=============================
Audio loading troubleshooting
=============================

This page is intended to document how to install audio backends and
provides troubleshooting steps for your audio loading troubles.

Introduction
============

SpeechBrain now uses `soundfile <https://pypi.org/project/soundfile/>`_ as the
sole supported audio I/O backend through the :mod:`speechbrain.dataio.audio_io` module.

The soundfile backend supports most common audio formats including:
``wav``, ``flac``, and ``mp3``. For advanced format support or issues,
please refer to the sections below.

.. note::
   **Legacy torchaudio backends**: SpeechBrain previously used torchaudio for
   audio I/O, which supported three backends: ``ffmpeg``, ``sox`` and ``soundfile``.
   However, torchaudio 2.9 deprecated all audio I/O support so SpeechBrain
   now relies on ``soundfile`` directly for audio I/O.

Recommended install steps
=========================

The pip package `soundfile` is a dependency of SpeechBrain and should be automatically
installed when you install SpeechBrain.
Starting with SoundFile 0.12.0, the pip package bundles a prebuilt ``libsndfile``
for most platforms (Windows, macOS, Linux), so it typically works out of the box
when installed via pip.

If you encounter issues with audio loading:

- **Update soundfile**: Try running ``pip install --upgrade soundfile`` to get
  the latest version with updated ``libsndfile`` binaries.

- **On Linux with superuser rights**: Install ``libsndfile`` through your
  distribution's package manager (e.g., ``sudo apt install libsndfile1`` on
  Ubuntu/Debian).

- **For advanced codec support**: If you need to work with formats not supported
  by soundfile (e.g., AAC/M4A), you may need to convert your audio files
  to a supported format like WAV or FLAC using external tools such as ``ffmpeg``.

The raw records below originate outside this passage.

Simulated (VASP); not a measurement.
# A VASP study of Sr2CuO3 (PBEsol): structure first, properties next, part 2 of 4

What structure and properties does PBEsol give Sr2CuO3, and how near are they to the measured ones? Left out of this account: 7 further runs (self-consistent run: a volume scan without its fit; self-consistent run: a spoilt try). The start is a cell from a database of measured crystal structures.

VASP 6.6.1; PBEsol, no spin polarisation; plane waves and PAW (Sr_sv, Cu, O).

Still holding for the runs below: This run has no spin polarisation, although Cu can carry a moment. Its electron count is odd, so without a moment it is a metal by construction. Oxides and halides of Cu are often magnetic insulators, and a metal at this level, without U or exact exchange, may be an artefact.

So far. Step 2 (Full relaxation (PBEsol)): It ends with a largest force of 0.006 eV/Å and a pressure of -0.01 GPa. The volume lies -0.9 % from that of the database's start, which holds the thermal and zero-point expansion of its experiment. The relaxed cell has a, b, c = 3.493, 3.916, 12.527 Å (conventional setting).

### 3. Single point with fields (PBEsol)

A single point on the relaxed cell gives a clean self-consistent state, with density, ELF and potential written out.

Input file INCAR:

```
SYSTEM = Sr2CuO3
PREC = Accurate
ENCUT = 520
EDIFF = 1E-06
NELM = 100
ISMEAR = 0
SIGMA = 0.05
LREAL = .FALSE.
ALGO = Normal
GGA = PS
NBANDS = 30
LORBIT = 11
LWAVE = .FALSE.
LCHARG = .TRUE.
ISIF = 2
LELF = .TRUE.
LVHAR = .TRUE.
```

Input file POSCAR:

- **Check installation**: You can verify soundfile is working by running:

  .. code-block:: python

      import soundfile as sf
      print(sf.__version__)
      print(sf.available_formats())

SpeechBrain Audio I/O API
==========================

SpeechBrain provides its own audio I/O interface through the
:mod:`speechbrain.dataio.audio_io` module. Usage example:

.. code-block:: python

    from speechbrain.dataio import audio_io

    # Load audio file
    audio, sample_rate = audio_io.load("path/to/audio.wav")

    # Get audio metadata
    info = audio_io.info("path/to/audio.wav")
    print(info.sample_rate, info.duration, info.channels)

    # Save audio file
    audio_io.save("output.wav", audio, sample_rate)

This API is compatible with the previous torchaudio-based interface, making
migration straightforward.